Knudsen EML - Technology demonstrator for measuring evaporation rates of metals and alloys

- High-precision determination of material constants under zero-g conditions -

- Preparatory work for measurements on the International Space Station (ISS) -

Material constants are required to develop new materials for the aerospace, automotive and energy industries. With these highly accurate experimentally determined data, complex metallurgical melting processes can be simulated later, for example. The microstructure of the new alloy can be specifically adjusted and alloy properties such as strength, hardness, temperature and corrosion resistance can be predicted. The necessary number of metallurgical melting experiments can thus be minimized. These can only be carried out on an industrial scale at high cost and expense.

Material constants and fundamental thermodynamic data such as enthalpy, entropy and Gibbs energy of the evaporation reaction as well as the partial and molar mixing parameters can be determined via the temperature dependence of the vapor pressure of a sample.

The vapor pressure can be determined using the Knudsen-effusion method in a high vacuum. For this purpose, a sample is heated in a so-called Knudsen cell. The crucible of the Knudsen cell is closed with a cap with a small opening. At a constant temperature, the sample is in equilibrium with its gas phase. Due to the large free path length of the gas species, particles only escape randomly from the opening of the Knudsen cell. This is called effusion. Thermodynamic data are calculated from the measured temperature-dependent mass loss.

In a joint project with the TU Clausthal, the German Aerospace Center (DLR-MP) and Airbus Space and Defense, a test setup is to be developed that will make it possible to conduct a Knudsen effusion experiment on the International Space Station (ISS). Vapor pressures are to be measured in a Knudsen cell with a high-resolution nanoscale.

The sample is positioned in the middle of the Knudsen cell by a magnetic field. Thus the free evaporation and the resulting thermodynamic data can be investigated without the influence of gravity.

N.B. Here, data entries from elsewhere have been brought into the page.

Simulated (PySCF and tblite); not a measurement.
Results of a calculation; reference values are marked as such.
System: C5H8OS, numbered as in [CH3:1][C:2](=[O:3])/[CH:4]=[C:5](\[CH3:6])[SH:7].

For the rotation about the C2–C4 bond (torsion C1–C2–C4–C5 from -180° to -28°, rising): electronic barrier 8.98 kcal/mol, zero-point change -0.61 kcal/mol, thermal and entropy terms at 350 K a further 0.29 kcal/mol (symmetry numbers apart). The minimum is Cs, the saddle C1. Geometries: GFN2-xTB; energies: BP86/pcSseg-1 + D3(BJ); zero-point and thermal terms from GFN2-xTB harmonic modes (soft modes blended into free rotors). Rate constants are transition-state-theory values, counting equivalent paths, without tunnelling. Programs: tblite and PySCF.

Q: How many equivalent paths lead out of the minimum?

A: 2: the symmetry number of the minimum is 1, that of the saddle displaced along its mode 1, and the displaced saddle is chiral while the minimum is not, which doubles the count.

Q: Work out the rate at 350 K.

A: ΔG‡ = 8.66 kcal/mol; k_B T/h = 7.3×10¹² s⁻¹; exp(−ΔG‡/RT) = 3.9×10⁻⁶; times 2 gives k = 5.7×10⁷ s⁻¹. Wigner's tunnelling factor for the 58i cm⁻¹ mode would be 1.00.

The Institute for Applied Thermo- and Fluid Dynamics (ATF) at the Mannheim University of Applied Sciences is simulating the Knudsen Effusion in the new experimental set-up. Two different methods are used.

• An analytical method based on the Hertz-Knudsen-Langmuir equation
• Direct simulation Monte Carlo method (DSMC method)

With the analytical method it is possible to calculate a mass flow depending on the temperature, the opening geometry and the partial pressure in the Knudsen cell. With the DSMC method it is possible to calculate a molecular flow in which the temperature, velocity and position of the simulated gas species is known. Influences such as temperature gradients, magnetic field and geometry of the Knudsen cell can be simulated with this method.